My tiny life story begins with my first bedroom as a kid and my first apartment in my late teens.
Although my first bedroom only had enough room to accommodate a twin bed and a tiny desk or table, I loved it because it was my own private space. It was a rarity that each child would have their own bedroom in those days. I estimate its size to be 7’x9’ or 63 square feet, not including the closet.
According to my mother, it was marketed by the builder as a bonus room for a baby or an office, which was a luxury back then. Its best feature was a cleverly designed closet. One side of it had an attached wooden pole running across it for hanging clothes and a large shelf on top. The other side had about five built-in shelves from floor to ceiling. I used these shelves like a dresser.
Being a track house there were several other homes on our street that had the same or reversed floor plan as we did. It became somewhat of a decorating competition among the other kids for who could create the coolest bedroom from this tiny space. A couple of the kids, who were given much more freedom than my stepfather would allow, came up with some amazing designs. Mine was simple and ridiculously efficient in making the best “practical” use of the space.
I became very skilled at managing my possessions and living comfortably in a small space. The main benefit I gained was learning how to appreciate and enjoy it. When I ended up in a boy’s home at 15 and was living in a dorm with nine other guys, I really started to appreciate my tiny private space. After graduating from the boy’s home just before my senior year in high school, which was customary, I soon got my own tiny apartment.
Several months after I started public high school I was told by a counselor, who was evaluating my eligibility to graduate, that I only needed one more class. This happened because attending summer school was mandatory in the boy’s home. The counselor explained that by law I had to take a full schedule at that school or I could transfer to the adult night school and only have to take one class to graduate. There’s no way that I could pass up that deal. And since I already had a car, getting there would be no problem.
I had taken whatever jobs I could get while I was in the boy’s home. And being frugal, which I believe is part of the attraction to the tiny lifestyle, I saved the money. I was one of the few students in that public high school that had a car.
I enrolled in a psychology class at the evening adult high school, got a full-time job as a delivery driver, and rented a tiny apartment. At 17-18, I became the first person among my boys’ home and public high school friends to have a full-time job, an apartment, and a car.
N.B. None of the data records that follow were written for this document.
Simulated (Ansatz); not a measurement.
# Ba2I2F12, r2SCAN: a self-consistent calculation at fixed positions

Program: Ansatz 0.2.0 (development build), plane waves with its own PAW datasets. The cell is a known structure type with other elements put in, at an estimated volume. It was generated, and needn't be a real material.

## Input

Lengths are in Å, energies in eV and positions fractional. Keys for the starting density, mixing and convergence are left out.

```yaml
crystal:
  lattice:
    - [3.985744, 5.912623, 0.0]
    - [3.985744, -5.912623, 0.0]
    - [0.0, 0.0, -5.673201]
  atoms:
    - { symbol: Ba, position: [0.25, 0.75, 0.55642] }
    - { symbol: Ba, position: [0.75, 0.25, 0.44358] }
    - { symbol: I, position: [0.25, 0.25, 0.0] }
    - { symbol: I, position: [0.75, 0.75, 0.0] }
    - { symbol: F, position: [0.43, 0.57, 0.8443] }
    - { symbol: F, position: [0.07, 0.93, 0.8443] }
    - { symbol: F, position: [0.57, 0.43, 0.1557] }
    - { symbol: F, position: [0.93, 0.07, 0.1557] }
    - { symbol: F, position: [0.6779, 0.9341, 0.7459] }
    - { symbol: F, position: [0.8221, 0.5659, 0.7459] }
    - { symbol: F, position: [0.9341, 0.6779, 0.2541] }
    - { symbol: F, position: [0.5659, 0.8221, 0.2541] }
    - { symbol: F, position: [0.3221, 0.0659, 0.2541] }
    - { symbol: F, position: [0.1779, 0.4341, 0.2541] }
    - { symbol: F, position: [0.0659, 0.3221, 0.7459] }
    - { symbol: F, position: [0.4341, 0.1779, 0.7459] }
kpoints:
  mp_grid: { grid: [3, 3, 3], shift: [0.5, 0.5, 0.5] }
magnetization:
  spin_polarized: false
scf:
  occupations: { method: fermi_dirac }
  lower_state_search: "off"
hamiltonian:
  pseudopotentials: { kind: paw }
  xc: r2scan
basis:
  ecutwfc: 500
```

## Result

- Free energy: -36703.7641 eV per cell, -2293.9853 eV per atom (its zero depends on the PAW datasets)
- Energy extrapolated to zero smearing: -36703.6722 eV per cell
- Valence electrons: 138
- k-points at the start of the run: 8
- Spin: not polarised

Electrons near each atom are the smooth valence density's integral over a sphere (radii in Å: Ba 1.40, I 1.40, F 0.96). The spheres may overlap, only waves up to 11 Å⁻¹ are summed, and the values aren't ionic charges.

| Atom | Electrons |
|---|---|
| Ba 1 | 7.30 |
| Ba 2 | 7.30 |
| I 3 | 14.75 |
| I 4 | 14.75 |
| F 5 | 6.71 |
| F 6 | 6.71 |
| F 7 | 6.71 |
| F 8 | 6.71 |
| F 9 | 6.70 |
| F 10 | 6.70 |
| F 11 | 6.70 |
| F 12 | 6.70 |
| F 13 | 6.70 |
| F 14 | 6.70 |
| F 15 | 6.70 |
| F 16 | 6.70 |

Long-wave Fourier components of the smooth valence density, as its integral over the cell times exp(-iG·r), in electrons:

Describing this apartment as tiny is an overstatement. A more accurate description would be a micro apartment. I estimate its size to be 7’x15’ or 105 square feet, including the bathroom, shower, and closets. When most people hear square footage like that it is often assumed that it was a makeshift apartment that didn’t meet city building codes. That was not the case with this apartment. Actually, there were a total of four in two identical buildings about half of a block apart. There were two in each building.
I would call them micro studios. Here’s their layout. They had a single medium-sized window and entry door at one end. And a tiny bathroom with a toilet, a small sink, and a small shower at the other end. There was a small built-in floor-to-ceiling closet on either side of the bathroom door that created a two-foot hallway. Next to the window near the entrance was an amazing multipurpose kitchenette. It was an all-in-one unit that had two electric cooking burners and a small sink on top and a small refrigerator and storage area on the bottom. I’ve never seen anything like it before or since. The rest of the floor space only had enough room for a tiny table and one or two small chairs.
You’re probably thinking, “Where’s the bed?” That part involved a rather ingenious design. The first thing you notice when you walk in is a large cubical recessed space about 4′ off the floor that can accommodate a double or queen size bed. The space was about 7’ wide, 3’10” high, and 5’ deep. Here’s the ingenious part if you can imagine it. There are garages on the other side of the wall. The nose of a car fits underneath this box-like structure that protrudes into the garage. I don’t recall ever hearing a car’s engine. I figure it was either used for storage or I was too young to care.
Both of these twin micro studio apartments were built side by side at the rear of the buildings just in front of the garages. They were both adjoined by their bathroom walls. Two one-bedroom apartments sat on top of these micro studios and the garages behind them.
For a while, I had a friend in the micro studio next to me and a friend in one in the sister building down the street. We all got pretty creative in making the most of our tiny spaces. My friend in the twin building down the street did an incredible job making his micro apartment look much, much bigger by installing an absurd number of 12×12” mirror squares on the walls and inside the cubical bed space.
I’ve rented many small studio apartments over the years. But none has been as tiny as my first. The condo and house that I purchased when I was a corporate soldier were relatively small in terms of total square footage. My house was the second smallest single-family home in the entire master-planned community. It had three bedrooms and two bathrooms within only 1,083 square feet. I rarely used two of the bedrooms and only occasionally spent time in the living room.
Currently, I’m living in a 524 square-foot one-bedroom apartment. Had there been studio apartments in this complex, I would have rented one instead. I only use about three-quarters of the square footage in the apartment I’ve got. My goal is to build and move into the small house that I’ve been designing for years.
It seems that I’ve always been fascinated by and drawn to small spaces and things. In my early 20s, I had a one-man (me) landscaping business that specialized in small yards and patios. I also liked small cars. I wanted one of the first cars Honda imported to the US because it was so tiny. I was too young to get a driver’s license at the time, but I dreamed about having one someday. As I recall, the Honda N600 was about the size of the Toyota Scion IQ and it was powered by a motorcycle engine. I’m planning to make a tiny car my next vehicle purchase.
My love of tiny also extends to my choice of women. I’ve always been attracted to short, petite, tiny women, especially those with dark hair. I’ve had many girlfriends over the years in the 4’9” to 5’4” range. I’m 5′ 11″.